It’s only a week until Thanksgiving, and retailers are gearing up for a hectic and busy holiday season. The National Retail Federation released its most optimistic outlook about holiday retail shopping sales in years, anticipating an increase of 4.1% this year, to $616.9 billion nationwide. Holiday sales in the past 10 years have only grown by an average of 2.9%, so a significant boost in retail sales over previous years could help retailers in their slow but steady recovery from the 2009 recession.
And, more holiday shopping leads to more jobs. Nationally, retailers will hire between 725,000 and 800,000 temporary workers this year. This seasonal employment gives many workers the starting experience they need for the chance for a long-term position in retail.

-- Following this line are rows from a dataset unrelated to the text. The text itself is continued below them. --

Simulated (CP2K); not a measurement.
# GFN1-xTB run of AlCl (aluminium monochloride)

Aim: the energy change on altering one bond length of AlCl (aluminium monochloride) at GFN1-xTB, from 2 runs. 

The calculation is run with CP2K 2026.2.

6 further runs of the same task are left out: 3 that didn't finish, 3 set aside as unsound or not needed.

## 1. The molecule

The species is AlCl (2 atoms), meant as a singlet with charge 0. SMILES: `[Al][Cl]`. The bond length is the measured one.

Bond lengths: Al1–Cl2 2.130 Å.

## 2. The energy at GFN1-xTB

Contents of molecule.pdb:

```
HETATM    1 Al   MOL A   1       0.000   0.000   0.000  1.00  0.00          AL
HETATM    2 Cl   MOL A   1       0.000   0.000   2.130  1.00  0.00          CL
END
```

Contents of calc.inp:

But this year, there’s a serious unexpected problem for west coast retailers: will stores be able to get their merchandise in time for the holidays? Ports up and down the west coast are experiencing delays as 20,000 longshoremen currently working without a contract enact slowdowns. The International Longshoremen and Warehouse Union’s agreement with the Pacific Maritime Association (which represents ports and terminals across the west coast) expired this last July, and, even after months of negotiation, no new contract agreement has been reached.
West coast ports are vital for the U.S. economy. About 12.5% of U.S. GDP is linked to west coast ports, and a study by the National Retail Federation estimates a west coast port lockout or strike could cost the economy $2 billion per day. And it’s not just retailers that are impacted by slowdowns or shutdowns; farmers aren’t able to ship their products, leading to food spoiling. Manufacturing businesses are left without crucial base materials, and may have to layoff employees for the duration of a slowdown.
For some companies, flying in merchandise instead of sending it on a cargo ship is an option. But, air freight often costs 10 times more than ship freight, and higher shipping costs mean higher costs to consumers. If the west coast port slowdown continues – or is allowed to worsen into a strike or lockout – holiday shopping will suffer not only from lack of products, but also from the smaller paychecks many manufacturing employees will receive, as companies are forced to impose temporary layoffs while cargo is delayed.
What does the port slowdown mean for consumers? According to a consumer survey by the National Retail Federation, the average shopper is planning to spend $804 this holiday season. But, if stores’ merchandise does not arrive in time, shoppers won’t spend as much, and the west coast’s economy may experience a disappointing holiday season.